Everyday Greatness

“The great commitment is so much easier than, and can all too easily shut our hearts to, the ordinary everyday commitment.”  Dag Hammerskjöld

I feel noble when I make sacrifices for something great–charities or campaigns, ministries, missions, art, a quest, a pilgrimage, a career.

To make room for the everyday and ordinary, however, can feel annoying. When I’m worn out by the great things I’ve been doing, it requires commitment to do humdrum chores, exercise, eat and share wholesome food, or listen graciously to my loved ones’ everyday concerns.

 Here’s a stinger, the next sentence of the quote regarding greatness:
“A willingness to make the ultimate sacrifice can be associated with, and even produce, a great hardness of heart.”
The great commitment is easier, because it makes me feel important. But everyday commitments really matter. Truly great people don’t neglect them.
The “inspiring people” I’m blogging about have this in common: while they maintain a commitment to doing and being their best, they also keep an open heart to the duties and joys of everyday life. They are generous and humble. They take their turns doing the dishes.

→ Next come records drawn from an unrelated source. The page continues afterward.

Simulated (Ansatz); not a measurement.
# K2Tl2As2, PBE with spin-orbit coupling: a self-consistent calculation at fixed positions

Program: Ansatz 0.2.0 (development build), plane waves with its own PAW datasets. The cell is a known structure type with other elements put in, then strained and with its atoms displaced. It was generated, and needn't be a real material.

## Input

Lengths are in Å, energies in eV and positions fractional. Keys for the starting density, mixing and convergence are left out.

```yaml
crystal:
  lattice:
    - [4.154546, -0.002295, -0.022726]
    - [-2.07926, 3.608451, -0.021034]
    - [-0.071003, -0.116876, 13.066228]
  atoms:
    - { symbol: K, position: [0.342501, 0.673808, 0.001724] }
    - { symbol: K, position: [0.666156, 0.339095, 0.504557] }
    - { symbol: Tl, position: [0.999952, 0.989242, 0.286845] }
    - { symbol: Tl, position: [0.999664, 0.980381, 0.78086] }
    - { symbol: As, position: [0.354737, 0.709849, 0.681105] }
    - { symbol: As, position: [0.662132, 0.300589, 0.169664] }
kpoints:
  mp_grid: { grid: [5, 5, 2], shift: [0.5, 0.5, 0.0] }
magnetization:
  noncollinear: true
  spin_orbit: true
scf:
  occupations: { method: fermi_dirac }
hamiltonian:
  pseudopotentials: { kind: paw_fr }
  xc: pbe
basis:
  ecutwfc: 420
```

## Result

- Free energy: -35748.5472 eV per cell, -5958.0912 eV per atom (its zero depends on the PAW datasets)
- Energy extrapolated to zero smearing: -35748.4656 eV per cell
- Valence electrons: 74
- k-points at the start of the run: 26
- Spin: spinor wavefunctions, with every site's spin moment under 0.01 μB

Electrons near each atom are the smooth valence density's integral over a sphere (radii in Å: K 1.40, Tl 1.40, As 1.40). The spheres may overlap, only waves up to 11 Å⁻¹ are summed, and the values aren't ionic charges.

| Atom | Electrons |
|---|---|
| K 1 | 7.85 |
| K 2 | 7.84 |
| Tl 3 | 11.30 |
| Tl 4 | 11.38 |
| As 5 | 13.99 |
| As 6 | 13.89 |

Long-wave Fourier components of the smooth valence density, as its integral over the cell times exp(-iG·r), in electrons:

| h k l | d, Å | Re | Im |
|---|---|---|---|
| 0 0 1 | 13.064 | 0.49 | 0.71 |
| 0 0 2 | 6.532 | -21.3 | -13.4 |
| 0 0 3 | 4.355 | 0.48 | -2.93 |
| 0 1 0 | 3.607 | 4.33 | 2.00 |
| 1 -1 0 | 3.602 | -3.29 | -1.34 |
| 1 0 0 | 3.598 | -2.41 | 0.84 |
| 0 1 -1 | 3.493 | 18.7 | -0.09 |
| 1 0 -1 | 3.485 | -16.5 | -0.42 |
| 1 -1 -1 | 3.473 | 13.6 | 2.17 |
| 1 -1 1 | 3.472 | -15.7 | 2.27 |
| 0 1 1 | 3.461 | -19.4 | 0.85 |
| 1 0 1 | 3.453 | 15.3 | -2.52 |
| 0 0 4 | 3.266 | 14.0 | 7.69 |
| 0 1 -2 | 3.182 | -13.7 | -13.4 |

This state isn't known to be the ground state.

This is not a picture of the diplomat, Dag Hammerskjöld; it’s a picture of a nice boy who volunteered to do the dishes after a big party, which is another great way to be a diplomat.
Quotations are from Dag Hammerskjöld’s book, Markings, first published in 1964. I recently read the original publication, borrowed from my library, but it’s still in print in a mass paperback version, as a spiritual classic.
Hammerskjöld was a Swedish diplomat & economist, Secretary General to the United Nations, and Nobel Peace Prize winner. His book of personal meditations was published after his death, and gives a poetic and quotable account of his self-scrutiny. Reading Markings is like watching a world-famous peace-maker as he looks daringly and critically into the mirror, while he struggles to feel worthy of his public success and tries to resists the pride associated with being great.